Saturday, February 8, 2014

Where Are You Now?, by Mary Higgins Clark


Rating:1/5
7 discs
2008
Publisher: Simon & Schuster Audio
Narrator: Jan Maxwell
Source: Library book

Description: It has been ten years since twenty-one-year-old Charles MacKenzie Jr. ("Mack") went missing. A Columbia University senior, about to graduate and already accepted at Duke University Law School, he walked out of his apartment on Manhattan's Upper West Side without a word to his college roommates and has never been seen again. However, he does make one ritual phone call to his mother every year: on Mother's Day. Each time, he assures her he is fine, refuses to answer her frantic questions, then hangs up. Even the death of his father, a corporate lawyer, in the tragedy of 9/11 does not bring him home or break the pattern of his calls. 

Mack's sister, Carolyn, now twenty-six, realizes that she will never be able to get on with her life until she finds her brother. Despite her mother's objections, and a mysterious warning against the search, she resolves to discover what happened to Mack. Carolyn's pursuit of the truth about Mack's disappearance swiftly plunges her into a world of unexpected danger and unanswered questions. What do Mack's old roommates know about his disappearance? Can the police possibly believe that Mack is a shadowy predator of young women? Was he also guilty of his drama teacher's brutal murder and the theft of their taped sessions?

Carolyn's passionate search for the truth leads her into a deadly confrontation with someone close to her whose secret he cannot allow her to reveal
.
(From the back cover)

Review: Full disclosure, I technically did not read the whole book. About halfway through I got fed up and skipped to the last disc. And I had no trouble following what was going on. I don't consider this a good sign in a mystery or suspense novel.

This book is incredibly repetitive. While it might be normal for people trying to investigate someone's disappearance, or a string of murders, from my perspective as a reader, it was just incredibly frustrating and dull.

Another issue the book had was the serial killer investigation. I can't say that the way the police went about it was necessarily inaccurate, but I can say that I found that there was a serial killer investigation in the book rather strained credulity.

The serial killer case is based on the disappearance, no bodies found, of three women over a ten year period from different clubs in New York City and a fourth who goes missing early in the book. Even if you ignore the fact that the first one had a history as a runaway and that it's stated that the police initially assumed that was what had happened to her, I don't buy they'd connect her disappearance to the next one, which happened three years later from a different club. With no bodies, there's just not enough victims or a unique enough pattern to stand out in a city that size.

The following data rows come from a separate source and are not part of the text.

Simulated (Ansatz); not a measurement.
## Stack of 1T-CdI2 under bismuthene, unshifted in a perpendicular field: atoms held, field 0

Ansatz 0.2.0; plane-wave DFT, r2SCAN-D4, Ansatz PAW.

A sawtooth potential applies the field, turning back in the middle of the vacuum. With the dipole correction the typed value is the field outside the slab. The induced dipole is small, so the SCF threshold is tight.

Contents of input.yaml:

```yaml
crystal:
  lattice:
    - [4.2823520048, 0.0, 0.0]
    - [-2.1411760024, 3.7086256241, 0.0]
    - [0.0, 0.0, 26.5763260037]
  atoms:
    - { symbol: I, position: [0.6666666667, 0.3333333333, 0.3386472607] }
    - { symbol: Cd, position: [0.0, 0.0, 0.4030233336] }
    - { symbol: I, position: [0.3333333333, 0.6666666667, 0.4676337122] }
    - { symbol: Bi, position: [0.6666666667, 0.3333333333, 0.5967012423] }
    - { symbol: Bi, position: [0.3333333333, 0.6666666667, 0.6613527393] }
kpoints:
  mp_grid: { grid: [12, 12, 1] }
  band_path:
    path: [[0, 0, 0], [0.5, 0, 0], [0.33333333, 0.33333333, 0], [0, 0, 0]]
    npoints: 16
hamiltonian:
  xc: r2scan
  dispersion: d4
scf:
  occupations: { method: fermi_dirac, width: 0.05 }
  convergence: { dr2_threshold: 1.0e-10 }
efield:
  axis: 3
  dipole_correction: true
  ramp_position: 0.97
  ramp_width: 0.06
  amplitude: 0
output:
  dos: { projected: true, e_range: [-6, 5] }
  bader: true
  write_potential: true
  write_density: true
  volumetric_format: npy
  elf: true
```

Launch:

The ending seems to make sense, in the context of the book, but it involves a revelation that seems to come out of left field (it may have been set up in the part I skipped) and does involve a cop avoiding the perfectly normal step of mentioning the suspect's name to his colleagues at one point because the author hadn't quite reached the big reveal point. And for the reader to believe that the police hadn't blown up and gone through the pictures with a fine tooth comb years ago.

Thinking more on it, these are simultaneously the best and worst police investigators out there.

If, like me, you think the book's description sounds interesting, do yourself a favor and just skip to the end.